The Music & the Spoken Word broadcast airs live via TV, radio, and internet stream on Sunday at 9:30 a.m. mountain time. For information on other airtimes, visit “Airing Schedules” at musicandthespokenword.org.

This is an encore performance of Music & the Spoken Word specially selected while the Choir is practicing social distancing.

Music

Conductor: Mack Wilberg
Organist: Richard Elliott
Announcer: Lloyd Newell

“O Clap Your Hands”
Music: John Rutter
Lyrics: Psalm 47

“The Lord My Pasture Will Prepare”1
Music: Dmitri Bortniansky
Lyrics: Joseph Addison
Arrangement: Mack Wilberg

“Simple Gifts” (organ solo)
Music: Shaker melody
Arrangement: Richard Elliott

“Turn Around”2
Music: Harry Belafonte, Alan Greene, and Malvina Reynolds
Lyrics: Harry Belafonte and Malvina Reynolds
Arrangement: Michael Davis

“Father”
Music and Lyrics: R. Ross Boothe

"Sing!”3
Music and Lyrics: David Wilcocks, based on Toccata, from Symphony no. 5 by Charles-Marie Vidor

  1. On the CD This Is The Christ.
  2. On the CD Love Is Spoken Here and in the CD set Anniversary Collection.
  3. On the CD A Merry Little Christmas.


 

The Spoken Word

Just Like Dad

Good fathers make a big difference in the lives of their children—bigger, in fact, than they might realize. Fathers often try to share with their children some of their hard-won wisdom—lessons about work, integrity, and perseverance. But most children will tell you they remember less of what their fathers say and more of what they do—who they are. How blessed are the many sons and daughters who can say, “I want to be just like my dad,” or “Whenever I’m not sure what to do, I think about my dad and try to follow his example.” 

When they hear those words, fathers are touched but also terrified. Nothing makes a man aware of his weaknesses quite like fatherhood, and the only thing worse than fearing that his children won’t follow his example is realizing that they probably will. Of course, children know that their fathers aren’t perfect. In fact, that’s one lesson from good fathers that seems to stick especially well: children notice how their fathers handle mistakes—their own and their children’s. 

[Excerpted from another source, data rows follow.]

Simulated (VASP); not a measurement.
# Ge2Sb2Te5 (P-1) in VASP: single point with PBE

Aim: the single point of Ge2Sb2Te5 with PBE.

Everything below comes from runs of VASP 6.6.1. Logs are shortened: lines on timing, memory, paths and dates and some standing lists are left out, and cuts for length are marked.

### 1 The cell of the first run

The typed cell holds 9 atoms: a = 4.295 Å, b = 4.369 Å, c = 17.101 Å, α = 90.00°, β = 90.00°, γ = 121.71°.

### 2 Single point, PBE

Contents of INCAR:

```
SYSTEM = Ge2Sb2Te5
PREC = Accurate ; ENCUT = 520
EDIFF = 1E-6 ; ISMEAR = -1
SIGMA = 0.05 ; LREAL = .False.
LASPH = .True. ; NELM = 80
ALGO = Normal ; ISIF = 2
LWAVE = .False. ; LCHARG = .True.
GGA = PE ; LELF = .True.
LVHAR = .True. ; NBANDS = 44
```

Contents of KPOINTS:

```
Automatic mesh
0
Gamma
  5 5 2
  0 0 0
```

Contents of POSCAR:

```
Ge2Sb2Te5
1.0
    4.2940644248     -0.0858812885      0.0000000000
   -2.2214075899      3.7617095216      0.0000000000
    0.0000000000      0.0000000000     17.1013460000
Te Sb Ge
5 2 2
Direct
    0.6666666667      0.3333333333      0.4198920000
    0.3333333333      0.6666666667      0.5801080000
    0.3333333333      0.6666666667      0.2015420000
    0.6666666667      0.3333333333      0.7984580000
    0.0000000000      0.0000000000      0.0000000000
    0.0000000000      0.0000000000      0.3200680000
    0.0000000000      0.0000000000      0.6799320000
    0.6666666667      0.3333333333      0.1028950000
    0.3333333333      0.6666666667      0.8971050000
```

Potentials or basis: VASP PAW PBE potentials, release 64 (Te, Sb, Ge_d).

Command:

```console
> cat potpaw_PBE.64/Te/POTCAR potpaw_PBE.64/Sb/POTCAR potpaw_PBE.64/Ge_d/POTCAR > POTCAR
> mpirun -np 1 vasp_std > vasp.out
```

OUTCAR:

Good fathers treat mistakes not as failures but as opportunities for growth. Even when things go wrong, they keep loving and caring and trying. They see potential in the present and hope in the future. 

This perspective was captured well by Thomas Edison, who is reported to have said about the long process of inventing the light bulb: “I didn’t fail 1,000 times. The light bulb was an invention with 1,000 steps.” Charles Kettering, another well-known inventor, called failures “finger posts on the road to achievement.”1 A child who has learned this from the example of a father will go far in life, even if that life is marked with its share of “failures” pointing the way to success. 

So it may help the self-conscious father to know that when his children say, “I want to be just like my dad,” they don’t mean they expect to be perfect. They might mean, instead, that they plan to grow and learn and carry on, even in the face of troubles and setbacks. And they hope that this lesson they learned from their father will also find its way into the lives of their children—for generations to come.

  1. In Lynn G. Robbins, “Until Seventy Times Seven,” Ensign or Liahona, May 2018, 21.